Hosting models FAQ
My Shared Compute database has 0 CPU. What does this mean?
Shared Compute automatically allocates CPU for customers that do not specify their CPU amount. On API v5, this automatically allocated setting shows as CPU = 0. We also return an "Allocation as Fraction" result that shows what specific CPU value you have. CPU is allocated at 1/8th of a RAM, starting from each databases' minimum CPU amount up to 2 CPU. This CPU value will continue to scale as the RAM value scales.
Per the Shared Compute transition placement, my understanding is that because this instance has 8 GB of RAM, it should have 1 CPU allocated per member, but the cloud-databases CLI show 0 CPUs allocated.
See the previous answer.
I want fractional CPU. How do I do that?
Scale your database to the multitenant
hosting model, and its CPU to 0. This turns on the Shared Compute automatic CPU allocation, where CPU is 1/8th of the database's RAM allocation, up to 2 CPU.
What does it mean to have fractional CPU?
CPU time is divided into units called periods or time slices. In each time slice you get a duration of CPU run time.

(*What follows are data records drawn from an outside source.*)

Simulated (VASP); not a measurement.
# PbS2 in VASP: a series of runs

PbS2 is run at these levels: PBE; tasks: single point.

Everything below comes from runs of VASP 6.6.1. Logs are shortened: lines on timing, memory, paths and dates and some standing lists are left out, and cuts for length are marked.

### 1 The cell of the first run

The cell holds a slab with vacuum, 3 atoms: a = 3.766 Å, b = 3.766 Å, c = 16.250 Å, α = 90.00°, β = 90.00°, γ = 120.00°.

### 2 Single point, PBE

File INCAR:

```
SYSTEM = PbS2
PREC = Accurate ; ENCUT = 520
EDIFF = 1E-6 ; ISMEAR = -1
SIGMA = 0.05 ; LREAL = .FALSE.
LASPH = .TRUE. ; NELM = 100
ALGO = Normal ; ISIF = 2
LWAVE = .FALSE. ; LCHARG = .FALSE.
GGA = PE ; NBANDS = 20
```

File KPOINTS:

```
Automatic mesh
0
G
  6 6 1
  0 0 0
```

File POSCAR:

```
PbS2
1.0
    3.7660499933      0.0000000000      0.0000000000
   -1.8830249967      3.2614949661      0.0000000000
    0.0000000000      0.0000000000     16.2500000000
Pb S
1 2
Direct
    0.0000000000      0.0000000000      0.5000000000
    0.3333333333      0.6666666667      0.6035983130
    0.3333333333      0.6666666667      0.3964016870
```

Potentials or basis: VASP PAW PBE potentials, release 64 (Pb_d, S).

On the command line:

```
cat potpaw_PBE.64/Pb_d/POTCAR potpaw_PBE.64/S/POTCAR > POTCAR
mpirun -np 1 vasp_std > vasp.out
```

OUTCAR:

In general, the number of cores you specify decides how much CPU time you get. The default kernel run time is 50ms; therefore, with one core of CPU available, there is 20 time slices of 50ms run time.
If an instance A requests 0.5 cores or 500 millicores, assuming for simplicity that there is only one core of CPU on a node or server, instance A will get 10 time slices of 50ms run time each to complete the task. If it cannot complete the task within 10 time slices, the kernel throttles the instance's process after the 10 runs. The remaining 10 time slices for this CPU (since 1 core can have 20 time slices using default run time duration) is then scheduled for other processes while A waits. Once that is done, instance A gets the CPU for another 10 time slices.
I want to scale my database's resources, but they don't seem to be scaling?
For Shared Compute instances, make sure to set the host flavor to multitenant
and separately set your CPU and RAM values. For automatically scaling CPU (capped at 2 CPU), set the CPU to 0. To scale Isolated Compute, set the host flavor
to your desired size; do not set CPU and RAM values since the Isolated size already includes allocations for both. For more information, see the Scaling documentation.
My database is on a hosting model, even though my Terraform configuration didn't specify it.
Starting August, we begun to switchover customer instances to the new hosting models. This can lead to Terraform scripts that do not reflect the actualstate of the database, since these scripts do not have the new host_flavor
parameter.
Your database will still function as normal, though we recommend adding the host_flavor
parameter for future ease of use.
What does it mean to switch / migrate between hosting models? Will there be downtime?
Switching between databases is not a large migration, but a standard operation similar to our maintenance work. Therefore, it does not involve downtime, though we recommend your application to have retry and reconnect logic.
If we switch to a hosting model, or switch between hosting models, will the disk size be retained as per the current configuration?
Yes. Your disk will not be impacted due to hosting model changes.
Does autoscaling work?
Autoscaling continues to work for new hosting models. For Shared Compute, RAM and disk autoscaling remains available. For Isolated Compute, disk autoscaling is available.
Note: Due to the size jumps across Isolated Compute, we have currently disallowed RAM/CPU autoscaling on Isolated Compute. If there is interest in this feature, let our team know.
I’m getting a CLI failed status error or a 403 forbidden error, but on the UI and CLI it looks like my scale operation completed?
This is due to CLI token expiry. The CLI expires tokens to quickly to preserve the security of your system, meaning any operations in progress will show a fail state. We recommend refreshing your session, and checking the database for the results of the task.